Sep 26, 2020

Taytay to issue “pasaporte” to tourists paying environmental fees

The passport will allow tourists to gain access to the town’s attractions while at the same time enabling the municipality to track their movements through the bar code that is scanned from the passport when they go to a destination.

(Photo courtesy of Taytay tourism office)

 

The municipality of Taytay is fine-tuning its plans to reopen its tourist attractions by developing a tracking system using what it calls a “pasaporte” or “tourist passport.”

Taytay tourism officer Joie Matillano described the “pasaporte” as a multi-purpose document that will be issued to tourists when they pay the conservation and sustainable tourism fee (CSTF) presently required by the municipality.

The passport will allow tourists to gain access to the town’s attractions while at the same time enabling the municipality to track their movements through the bar code that is scanned from the passport when they go to a destination.

It will also serve as a guide to the attractions of Taytay as it also serves as a brochure containing information useful to visitors.

“Instead of issuing tickets, we are giving something to the tourists that is more valuable as a souvenir and is useful for Taytay tourism related stuff, pretty much including all the important information needed by the tourists to include easy monitoring of CSTF. Also, it can be more effective in the monitoring of tourist arrival and departure including contact tracing,“ Matillano said.

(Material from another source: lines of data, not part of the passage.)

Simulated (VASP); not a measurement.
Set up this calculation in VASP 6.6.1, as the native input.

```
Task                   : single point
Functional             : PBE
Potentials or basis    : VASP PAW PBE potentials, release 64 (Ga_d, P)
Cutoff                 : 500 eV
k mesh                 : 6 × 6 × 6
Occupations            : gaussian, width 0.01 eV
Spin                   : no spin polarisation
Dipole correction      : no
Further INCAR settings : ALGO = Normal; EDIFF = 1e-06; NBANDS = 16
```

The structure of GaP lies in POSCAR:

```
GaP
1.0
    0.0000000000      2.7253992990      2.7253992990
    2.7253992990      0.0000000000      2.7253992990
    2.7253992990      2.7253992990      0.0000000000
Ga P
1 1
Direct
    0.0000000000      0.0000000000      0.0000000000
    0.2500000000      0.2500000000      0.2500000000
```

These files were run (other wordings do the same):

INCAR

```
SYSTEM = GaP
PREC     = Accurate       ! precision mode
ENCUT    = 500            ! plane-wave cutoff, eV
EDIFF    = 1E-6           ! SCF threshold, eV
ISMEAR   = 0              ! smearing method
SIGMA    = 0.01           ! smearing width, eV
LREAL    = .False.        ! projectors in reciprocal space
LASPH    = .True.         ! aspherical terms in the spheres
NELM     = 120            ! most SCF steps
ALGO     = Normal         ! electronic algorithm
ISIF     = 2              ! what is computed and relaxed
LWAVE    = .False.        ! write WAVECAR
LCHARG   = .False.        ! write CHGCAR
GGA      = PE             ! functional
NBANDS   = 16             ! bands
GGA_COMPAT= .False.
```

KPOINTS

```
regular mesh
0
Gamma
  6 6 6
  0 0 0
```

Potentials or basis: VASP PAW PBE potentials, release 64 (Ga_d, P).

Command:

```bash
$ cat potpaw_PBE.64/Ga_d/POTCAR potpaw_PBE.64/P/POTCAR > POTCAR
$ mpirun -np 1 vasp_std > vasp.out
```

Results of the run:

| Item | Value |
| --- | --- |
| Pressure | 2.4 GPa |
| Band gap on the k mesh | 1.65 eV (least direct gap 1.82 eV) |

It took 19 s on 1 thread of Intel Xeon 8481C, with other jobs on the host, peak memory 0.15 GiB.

He explained that all the sites visited will have a corresponding stamp and passport will be scanned for recording purposes. Matillano said the municipal tourist passports are all in access to LGU-owned and managed tourist sites and are not for sale.

“What the tourist are paying for is the Conservation and Sustainable Tourism Fee (CSTF) na we issued before through ticket but we opted for this ‘pasaporte’ na lang. Also, magtatalaga kami ng staff sa entrance at exit upang doon pa lang his/her passport shall be stamped,“ he added.

According to Matillano, the 26 pages ‘pasaporte’ size would also serve as guide material when exploring in Taytay where important information about its culture, history and its attractions, to include banking, restaurants, hotels, emergency numbers to call, are presented in one through this ‘tourist passport’.

“There will be a page dedicated to perforated promo tickets that will give tourists discounts in accommodation facilities, restaurants, travel agencies, and even transportation fares in town. This is to encourage our local tourism establishments to check on the passports of our tourists, both tourists and tourism establishments get incentives,“ he added.